If the Department of Interior OKs the pact, it will give the upper tier states (Colorado, Utah, Wyoming, New Mexico) greater leeway to withhold discharges from Lake Powell in dry years. And it should prevent the states from suing one another or the federal government over the next couple of decades; that's usually good news for taxpayers.

But the agreement failed to move far enough toward the system that would assure uninterrupted access to water throughout the booming Southwest: the free market. Ultimately, as the region continues to grow, the compact will need to become more dynamic and allow states to implement more creative measures to satisfy water demand.

On balance, the deal boosts incentives for the thirsty, more-populous lower tier (Nevada, Arizona, California) to use water more wisely, which is surely a step forward.

Water allocations from the river were established during the 1920s, when the Southwest was sparsely populated. Problem is, as the population blossomed, annual rains and snows have not recharged the river nor delivered enough water to meet demand.

By law, the river basin states and Mexico are entitled to draw out nearly 17 million acre-feet of water each year. (An acre-foot provides roughly a one-year supply of water for two households.) But annual precipitation and runoff replenish the Colorado by only 14 or 15 million acre-feet. As a result, Lake Powell and Lake Mead, the river's primary storage facilities, are steadily drying up. Lake Mead is at 56 percent capacity; Lake Powell at 46 percent.

Even worse, California has regularly sucked out more than its yearly allotment of 4.4 million acre-feet. (It's also pertinent that 70 percent of California's Colorado River water does not quench city dwellers but instead irrigates desert farmland.)

So the Jan. 31 agreement signals progress. The good news for Coloradans is that, in dry years, the upper basin could release less than the 8.23 million acre-feet it's required to send downstream from Lake Powell. The tradeoff: In wet years, the upper tier would release more to replenish Lake Mead.
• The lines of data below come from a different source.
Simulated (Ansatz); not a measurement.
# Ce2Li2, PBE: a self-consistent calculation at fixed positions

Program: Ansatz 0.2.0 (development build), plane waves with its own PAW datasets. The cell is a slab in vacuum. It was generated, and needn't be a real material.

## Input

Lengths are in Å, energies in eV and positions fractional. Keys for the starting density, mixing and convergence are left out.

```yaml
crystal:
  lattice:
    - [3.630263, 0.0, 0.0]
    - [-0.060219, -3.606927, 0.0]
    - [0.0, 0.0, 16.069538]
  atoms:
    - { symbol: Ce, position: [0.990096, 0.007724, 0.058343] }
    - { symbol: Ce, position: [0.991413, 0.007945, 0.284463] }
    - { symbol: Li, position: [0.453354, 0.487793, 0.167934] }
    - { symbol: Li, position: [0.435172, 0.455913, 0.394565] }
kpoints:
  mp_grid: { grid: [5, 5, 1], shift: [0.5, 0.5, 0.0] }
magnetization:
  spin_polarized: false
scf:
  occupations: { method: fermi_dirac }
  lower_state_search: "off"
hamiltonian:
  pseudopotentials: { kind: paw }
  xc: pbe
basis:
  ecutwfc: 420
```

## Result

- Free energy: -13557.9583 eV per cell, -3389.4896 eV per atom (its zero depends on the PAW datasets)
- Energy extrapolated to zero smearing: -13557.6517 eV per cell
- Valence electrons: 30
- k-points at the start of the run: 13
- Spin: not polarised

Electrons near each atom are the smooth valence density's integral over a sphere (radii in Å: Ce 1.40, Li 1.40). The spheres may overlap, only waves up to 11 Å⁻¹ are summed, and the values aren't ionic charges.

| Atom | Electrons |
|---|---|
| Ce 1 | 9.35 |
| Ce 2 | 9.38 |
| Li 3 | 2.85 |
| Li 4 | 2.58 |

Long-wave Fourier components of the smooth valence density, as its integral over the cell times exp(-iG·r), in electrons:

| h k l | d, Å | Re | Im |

The agreement also encourages states to build more reservoirs for storage and allows bone-dry Nevada to pump well water into Lake Mead, replenishing that water resource without surrendering its allocation.

Still, states should be able to do more: to trade or sell a portion of their allocations, or import water from outside the region and sell it to states within the compact. For example, residents of Phoenix or Las Vegas might be eager to pay farmers near Palm Springs to idle their fields. But the Law of the River does not let those market forces work. Not yet, anyway.